Shea Weaver’s varied monikers — like Cheezecoat — correspond to where music has taken him.

Stephen Carradini July 6th, 2011

Shea Weaver
9-10 p.m. Friday
JJ’s Alley
212 E. Sheridan 605-4543

Cheezecoat
Saturday
Midsummer Nights’ Fair
Lions Park 450 S. Flood, Norman
normanfirehouse.com 329-4523

Shea Weaver is a busy man.

“You never know where things in life will take you,” said the Oklahoma City musician, who plays under his own name, as Cheezecoat and in Country Strange. His varied monikers correspond to the various places that music has taken him.

He started playing with Country Strange almost 10 years ago, after meeting guitarist Chris Boyd in college. “We learned to play our guitars together,” Weaver said. The band plays covers and originals in the “red dirt, Austin style.” Weaver writes some of the material and sings harmony in the band.
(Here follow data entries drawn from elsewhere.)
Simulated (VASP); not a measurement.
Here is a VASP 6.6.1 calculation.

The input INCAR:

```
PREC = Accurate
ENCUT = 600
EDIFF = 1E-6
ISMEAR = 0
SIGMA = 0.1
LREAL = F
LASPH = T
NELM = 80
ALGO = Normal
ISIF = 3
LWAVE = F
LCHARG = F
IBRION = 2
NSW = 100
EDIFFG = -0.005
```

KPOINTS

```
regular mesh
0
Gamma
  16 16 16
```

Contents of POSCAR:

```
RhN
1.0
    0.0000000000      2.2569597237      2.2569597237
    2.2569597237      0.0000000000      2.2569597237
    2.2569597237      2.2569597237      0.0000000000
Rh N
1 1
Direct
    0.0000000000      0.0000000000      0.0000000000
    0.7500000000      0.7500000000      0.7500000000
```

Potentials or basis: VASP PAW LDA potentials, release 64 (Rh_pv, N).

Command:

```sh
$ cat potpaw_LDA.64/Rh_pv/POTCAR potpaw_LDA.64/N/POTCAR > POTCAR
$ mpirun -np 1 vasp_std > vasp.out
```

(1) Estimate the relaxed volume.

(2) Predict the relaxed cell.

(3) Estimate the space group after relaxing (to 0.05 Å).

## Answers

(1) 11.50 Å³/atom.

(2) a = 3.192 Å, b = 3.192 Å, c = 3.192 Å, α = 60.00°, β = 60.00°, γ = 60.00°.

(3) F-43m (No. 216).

His songwriting skill grew out into solo work as well.

“I’m kind of a clown. I can make people laugh,” Weaver said. “I started writing songs, and some of them went blue. I call them honest.”

Weaver started playing his tunes, which currently include “Sex Position Song” and “Biggest Penis in History,” at JJ’s Alley during open-mike nights. He caught the attention of owners, who asked him to perform a more prestigious slot: Friday night opener.

“It’s an interesting show. The owner likes it, and I’m starting to get a little following,” Weaver said. With his raunchy material going full guns, he decided that his next project would be an album of children's songs.

A woman he was dating had two children, one of whom had trouble sleeping. He wrote some songs to facilitate the process and recorded them in his home studio. He gave them to friends, who gave them to friends. Next thing he knew, he was sleeping in Nashville on the couch of Wide Studios’ Andy Hunt.

“It was one of the projects he’d wanted to do for a while, doing a kids’ album,” Weaver said. Weaver had recently been laid off, so it was easy to take a month and head to Music City to record the self-titled Cheezecoat album.

When he came back, life took him back to the same job he’d had before.

“I got rehired. I gotta pay the bills,” Weaver said. “I do the kid thing on the side.”

That includes the circuit of schools and day cares, as well as Saturday’s gig at Midsummer Nights’ Fair. He’s aware of local band Sugar Free Allstars, who make a living as professional musicians, but he’s not specifically shooting for that outcome with his Cheezecoat project; at least, not more than any other of his projects.

“Whichever one catches on first will be the one I gravitate toward. I love performing, whether it’s Country Strange or comedy or kids’ stuff,” he said.